Dogs for Hogs??

Google Monteria hunting and you will see where my user name was derived.

After almost 30 years breeding and running hog dogs, I can tell you three things.

1) lots of people with no first hand experience repeat what they hear.
2) there are many methods, many special requirements and many different traits required for individual terrains, population densities and climates. There are lots of different ways to skin the hog dog cat and one size does not fit all.
3) and most important to your question, every dog is an individual and must be judged upon it's own merit. Breed, breeder, lineage, litter and parents don't mean ****. A cull is a cull and a stud is a stud no matter how they came to be.

As a result, one man's trash is another man's treasure.

And yes, pits have a great nose and tons of drive, and they can work great alone IF the circumstance is correct. I have run just a single catch dog in many situations where nothing else worked as well.

Steve
 
^^ Yup. Brent, my son-in-law, has been running dogs on hogs since he was in High School (in his thirties now). From what I've seen he pretty much follows what you just said. He hunts farm fields, creek and river bottoms... it just depends.
 
Bulldogs make great catch dogs after the hog has been bayed....tracking dogs not so much.
 
Google Monteria hunting and you will see where my user name was derived.

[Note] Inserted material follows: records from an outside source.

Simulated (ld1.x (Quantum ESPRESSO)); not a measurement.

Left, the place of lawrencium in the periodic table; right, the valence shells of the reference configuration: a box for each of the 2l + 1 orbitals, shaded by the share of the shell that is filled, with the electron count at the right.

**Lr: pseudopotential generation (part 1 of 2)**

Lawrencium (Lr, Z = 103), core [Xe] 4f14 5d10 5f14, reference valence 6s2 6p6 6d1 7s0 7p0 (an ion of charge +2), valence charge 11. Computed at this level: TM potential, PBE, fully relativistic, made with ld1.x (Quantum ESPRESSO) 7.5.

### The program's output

After almost 30 years breeding and running hog dogs, I can tell you three things.

1) lots of people with no first hand experience repeat what they hear.
2) there are many methods, many special requirements and many different traits required for individual terrains, population densities and climates. There are lots of different ways to skin the hog dog cat and one size does not fit all.
3) and most important to your question, every dog is an individual and must be judged upon it's own merit. Breed, breeder, lineage, litter and parents don't mean ****. A cull is a cull and a stud is a stud no matter how they came to be.

As a result, one man's trash is another man's treasure.

And yes, pits have a great nose and tons of drive, and they can work great alone IF the circumstance is correct. I have run just a single catch dog in many situations where nothing else worked as well.

Steve
This is 100% correct!

A lot has to do with terrain. Are you hunting off horseback or out of a buggy or an airboat? Are you hunting in thick timber or a marsh or the red dirt of the west Texas mesquite ocean like we do? Are you hunting big parcels of land or 100 acre clumps? How good of shape are you in personally? Could you play 20min of competitive soccer with the high school team or do you get winded putting shoes on?
You got closer working dogs like pits and curs. And long working dogs like Catahoulas and walkers. Or these heathen German short hair pointers we got to chase quail with who have no fear in baying up a big sow.

There are lots and lots of variables and one size doesn't fit all. I will say that hunting hogs with dogs isn't for the tender hearted and thats why I don't personally own "hog dogs". I have lots of friends who do and I usually just drive the buggy. It can be pure pandemonium with 40 legs and 20 eyes and a **** load of teeth milling around a cactus patch. And like someone else said....don't get too attached cause it's not an if or when a dog or person gets injured.....its a "how bad".

I had a friend in high school who ran walkers and had a Argentine dogo named panic as a catch dog. When that big white beast came out of the box.... EVERYTHING was in panic mode.